Glacier National Park officials, in coordination with the U.S. Fish and Wildlife Service, euthanized a food-conditioned, 5-year-old female grizzly bear on Thursday, July 20, in the Many Glacier area on the park’s east side.
“This action was taken after the bear received multiple food rewards from unsecured sources, causing it to exhibit increasingly aggressive behavior,” according to a press release the park issued Friday. “This behavior posed a threat to human safety making it necessary to remove it from the population.”
On Tuesday, June 27, the grizzly was reported moving through the Many Glacier Campground where she obtained unsecured human food from a campsite picnic table, according to park officials. Because the bear received a food reward, and in accordance with Glacier National Park’s Bear Management Plan, park staff restricted the Many Glacier Campground to hard-sided camping only. Staff hazed the grizzly out of the campground on two later occasions. The campground re-opened to all camper types on Monday, July 10, after radio tracking showed the bear was no longer in the immediate area for several days.
On Tuesday, July 18, the same bear appeared at the Swiftcurrent Lake Boat Launch where she aggressively charged a family picnicking on the shoreline, the release states. The family was able to secure food items; however, the bear successfully obtained beverages that were left cooling in the lake. The incident was immediately reported to park staff.
“Park officials made the decision in coordination with U.S. Fish and Wildlife to capture and remove the animal as per the park’s bear management plan,” the release states. “Park officials coordinated with the U.S. Fish and Wildlife Service as required under the Endangered Species Act. On Thursday, July 20, the grizzly was euthanized near Lake Sherburne.”
Radio-collared in 2019 as part of a grizzly bear population trend study in which the park monitors up to 10 radio-collared female grizzly bears, the removal of the female bear marks the first food-conditioned grizzly bear to be euthanized in the park since 2009.
There are an estimated 300 grizzly bears in Glacier National Park. Numerous state and federal agencies work together to manage and recover the grizzly bear population in the Northern Continental Divide Ecosystem, which includes Glacier National Park.
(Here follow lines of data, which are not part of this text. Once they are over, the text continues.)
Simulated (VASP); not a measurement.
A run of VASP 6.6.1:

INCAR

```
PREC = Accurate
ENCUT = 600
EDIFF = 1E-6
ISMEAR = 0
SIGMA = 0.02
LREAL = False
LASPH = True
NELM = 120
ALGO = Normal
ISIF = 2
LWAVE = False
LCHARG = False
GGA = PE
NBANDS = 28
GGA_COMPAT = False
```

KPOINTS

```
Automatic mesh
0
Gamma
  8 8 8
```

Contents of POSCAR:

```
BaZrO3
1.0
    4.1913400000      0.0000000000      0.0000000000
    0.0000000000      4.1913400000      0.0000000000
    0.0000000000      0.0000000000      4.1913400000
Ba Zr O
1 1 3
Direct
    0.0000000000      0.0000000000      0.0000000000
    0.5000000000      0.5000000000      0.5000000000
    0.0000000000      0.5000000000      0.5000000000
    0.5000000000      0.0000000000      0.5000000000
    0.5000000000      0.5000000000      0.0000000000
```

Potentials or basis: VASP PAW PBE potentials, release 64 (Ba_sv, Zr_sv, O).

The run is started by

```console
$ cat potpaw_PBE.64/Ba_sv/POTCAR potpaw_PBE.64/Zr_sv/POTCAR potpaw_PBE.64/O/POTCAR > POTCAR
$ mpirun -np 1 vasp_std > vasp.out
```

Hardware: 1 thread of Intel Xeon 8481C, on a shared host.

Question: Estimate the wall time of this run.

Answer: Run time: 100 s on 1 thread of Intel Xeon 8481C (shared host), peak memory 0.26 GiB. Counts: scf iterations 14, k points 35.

Once a bear receives a human food reward, it can become food conditioned. Food rewards can include items such as human food, trash, livestock feed, and pet food. Over time, food conditioned bears may become bold or aggressive in their attempts to obtain human food, as was the case with this bear. Once a bear has become food-conditioned, hazing and aversive conditioning are unlikely to be successful in reversing this type of behavior. Food-conditioned bears are not relocated due to human safety concerns.
Park visitors can help ensure the future of grizzly bears by taking steps to prevent bears from becoming food conditioned. Do not stop along roadways in the vicinity of bears. Secure all food and garbage. Report all bear sightings to the nearest ranger. It may be cliché; however, more often than not, “a fed bear is a dead bear.”